Perhaps you should be forewarned: many listeners do NOT share my affection for Golovanov's visionary, uninhibited, wildly impassioned and very subjective conducting. In fact, Jed Distler's damning review of these CDs (a '2' rating on a scale of 1 to 10) at classicstoday concludes by saying "Anyone who buys this revolting release deserves it!" Well, what Mr. Distler hears as REVOLTING sounds utterly REVOLUTIONARY to my ears. Golovanov even achieves what I previously had thought was an impossible task: he makes Glazunov's intractable 6th Symphony sound like a masterpiece!

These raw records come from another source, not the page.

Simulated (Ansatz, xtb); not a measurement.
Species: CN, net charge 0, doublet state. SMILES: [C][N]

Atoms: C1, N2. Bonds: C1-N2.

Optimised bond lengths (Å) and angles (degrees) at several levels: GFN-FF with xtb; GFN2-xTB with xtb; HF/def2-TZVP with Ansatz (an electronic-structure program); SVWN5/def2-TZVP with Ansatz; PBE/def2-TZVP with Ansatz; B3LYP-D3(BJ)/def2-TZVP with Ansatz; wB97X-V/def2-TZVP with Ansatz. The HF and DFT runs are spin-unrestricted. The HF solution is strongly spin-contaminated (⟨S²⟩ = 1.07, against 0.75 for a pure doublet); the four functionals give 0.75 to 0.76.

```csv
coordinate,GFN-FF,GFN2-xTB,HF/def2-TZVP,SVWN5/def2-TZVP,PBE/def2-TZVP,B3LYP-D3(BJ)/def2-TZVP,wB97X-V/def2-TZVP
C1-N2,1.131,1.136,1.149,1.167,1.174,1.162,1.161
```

As usual, IMG has done a strange job of assembling what it feels is a "representative" collection of a conductor's artistry. Why, for example, do we get so much Liszt here - or, for that matter, so little. Golovanov (1891-1953, student of Ippolitov-Ivanov) recorded all of Liszt's tone poems (I have most of the others on Melodiya LPs, and generally IMG's transfers of just five of them here are quite good). So we have SOME but not ALL of Golovanov's Liszt here - either IMG should have given us ALL of them, or just selected ONE (perhaps the Orpheus, a fascinating contrast to Beecham's) and moved on to more diverse examples of Golovanov's repertoire. Fond as I am of these Mendelssohn selections, they certainly lack the quicksilver delicacy one hears in versions by Maag, Kletzki and Schuricht. The live 1812 Overture is wonderfully over the top and exciting, but it has already appeared in better sound on the Boheme CD label, coupled with Golovanov's UNIQUE Tchaikovsky Pathetique (see my review).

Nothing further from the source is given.